The answer to whether or not students understand what they read or watch on their own is no. Well, to be more accurate, the answer is not 100 percent yes. A teacher’s job, from the position’s inception, has been to bridge the gap between what a student is exposed to and what a student understands. For the majority of kids, self-teaching is not the most effective method. The advent of websites has not eliminated the need for someone to facilitate how that knowledge is interpreted — to put it in context.
The same could be said about textbooks. They are not any different than a website or a movie — the medium through which knowledge is presented is different, yes, but the knowledge is the same. Still, with the introduction of textbooks, teachers persisted. It goes without saying, of course they would stick around. Without a teacher, all that information is just meaningless facts. If in a history class one did not have a teacher to draw the line between the numerous events and people and places, the whole of history’s subtleties would be lost.

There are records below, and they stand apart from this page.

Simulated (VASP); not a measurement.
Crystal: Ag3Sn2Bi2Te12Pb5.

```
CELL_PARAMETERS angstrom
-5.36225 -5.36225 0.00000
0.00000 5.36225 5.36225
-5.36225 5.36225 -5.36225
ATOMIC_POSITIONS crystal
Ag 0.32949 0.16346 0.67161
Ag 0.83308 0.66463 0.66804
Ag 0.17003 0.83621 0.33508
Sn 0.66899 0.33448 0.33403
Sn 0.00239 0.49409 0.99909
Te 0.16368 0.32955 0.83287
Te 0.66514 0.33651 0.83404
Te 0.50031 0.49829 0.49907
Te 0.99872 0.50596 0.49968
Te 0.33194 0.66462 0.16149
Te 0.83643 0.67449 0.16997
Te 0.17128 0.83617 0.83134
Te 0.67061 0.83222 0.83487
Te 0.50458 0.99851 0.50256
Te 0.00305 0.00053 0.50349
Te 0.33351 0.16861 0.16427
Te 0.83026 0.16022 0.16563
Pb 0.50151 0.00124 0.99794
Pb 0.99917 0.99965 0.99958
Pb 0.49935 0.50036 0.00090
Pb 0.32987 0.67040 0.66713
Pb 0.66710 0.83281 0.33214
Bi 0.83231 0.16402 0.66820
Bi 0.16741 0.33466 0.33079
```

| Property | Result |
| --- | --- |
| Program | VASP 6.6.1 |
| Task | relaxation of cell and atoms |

Even more disastrous is the one-sided interpretation all these media provide. One perspective does not equate to understanding. Subjective topics like history, where opinions and biases lay distributed along a broad spectrum, would be unintelligible without someone who has exposed themselves to those opinions already. A teacher’s job lies fundamentally in their ability to expose their students to a wide variety of interpretations and find ways to explain where some fall short and others pick up the slack. A website or a movie will, in most cases, offer only one avenue of understanding with no opportunity to discuss the alternatives.
In either case, those two media exist to present information. It does not captivate just because it is there. Again, this is where a professor would come in. Without the passion of a teacher whose life is the presented information, interest will not come. It won’t sprout from thin air.
Math, for example, can at times present topics that are difficult to grasp for some people. This is not to say that some people are not as intelligent as those who can self-teach, just that they need a lot of guidance to get a grip on what is taught. Without a teacher who will ensure that students “get it,” some just won’t. Without teachers who can instill their devotion for their craft into their students, some of those students will never be interested.
If we regard teachers as no more than sources of information, one-dimensional spouts of knowledge, teachers are not necessary to our education anymore. Websites and movies and readings and textbooks could satisfy our educational needs from now till the end of days. But such an heinous, inaccurate interpretation of teaching ignores what it means to be a teacher. Teachers do not grab information from the internet or from a textbook to throw it back at their students with no explanation; teachers strive to instill understanding and passion for what they teach. That is the true tragedy of relying on technology for our education; such a misstep would create mindless, disinterested zombies who lack the drive to understand instead of just collect.